Is there a support group out there for people who are addicted to cookbooks?

I kid you not when I tell you that my current cookbook count is at 89 books, and is showing no signs of slowing. The collection has long since outgrown the bookshelves I bought especially for it two years ago. Now the books spill over onto the couch, windowsills, and night table. Yes, I read cookbooks in bed, like normal people read novels and magazines.

The point of this confession, though, is to say this: When I came home on Friday with some magnificent blackberries and figs, not a single one of the 89 cookbooks on my shelf had a recipe for the salad I was envisioning. So I concocted it myself. I take all the credit.

The combination of blackberries and figs might be unexpected, but boy, did it work. The addition of basil in the vinaigrette was a wonderful touch, too. If you can get a hold of some seasonal blackberries and figs, please try this salad. And, if you own anywhere near as many cookbooks as I do, please offer your support by commenting on this post. Your words will be a comfort to my addicted soul.
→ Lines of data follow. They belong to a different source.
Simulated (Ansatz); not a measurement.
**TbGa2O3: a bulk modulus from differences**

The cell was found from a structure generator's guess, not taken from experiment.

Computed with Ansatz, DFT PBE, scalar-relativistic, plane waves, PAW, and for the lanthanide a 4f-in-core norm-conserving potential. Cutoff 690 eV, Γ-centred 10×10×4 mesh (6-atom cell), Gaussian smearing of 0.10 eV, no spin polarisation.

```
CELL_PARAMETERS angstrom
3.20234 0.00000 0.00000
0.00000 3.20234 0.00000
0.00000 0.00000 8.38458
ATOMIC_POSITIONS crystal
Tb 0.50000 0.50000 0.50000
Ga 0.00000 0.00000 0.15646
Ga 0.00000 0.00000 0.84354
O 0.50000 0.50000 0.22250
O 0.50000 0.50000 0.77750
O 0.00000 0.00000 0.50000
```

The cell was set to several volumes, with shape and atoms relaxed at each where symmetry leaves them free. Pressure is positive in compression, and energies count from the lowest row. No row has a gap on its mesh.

Blackberry Fig Salad with Balsamic Vinaigrette
Serves 4; 15 minutes prep

1 head of green or red leaf lettuce
4 figs
16 blackberries, cleaned and dried
a handful of pecans, toasted
goat cheese, optional
1/4 cup olive oil
2 tablespoons balsamic vinegar
3-4 leaves of basil (more if they are small)
1/4 teaspoon salt
some black pepper
1/8 teaspoon sugar
1 clove garlic, chopped

Clean and dry the greens and then set them aside in a large bowl. 

In a mini blender, combine the olive oil, vinegar, basil, salt, pepper, sugar, and garlic. Blend till smooth. (You can use a jar instead. The texture will be a bit less smooth and you'll want to crush the garlic and chop the basil.) 

Immediately before serving, toss the greens with the dressing. Put 1/4 of the greens on each of four plates. Arrange the blackberries, figs, and pecans on top of the greens. Crumble on some goat cheese, if desired. Serve immediately.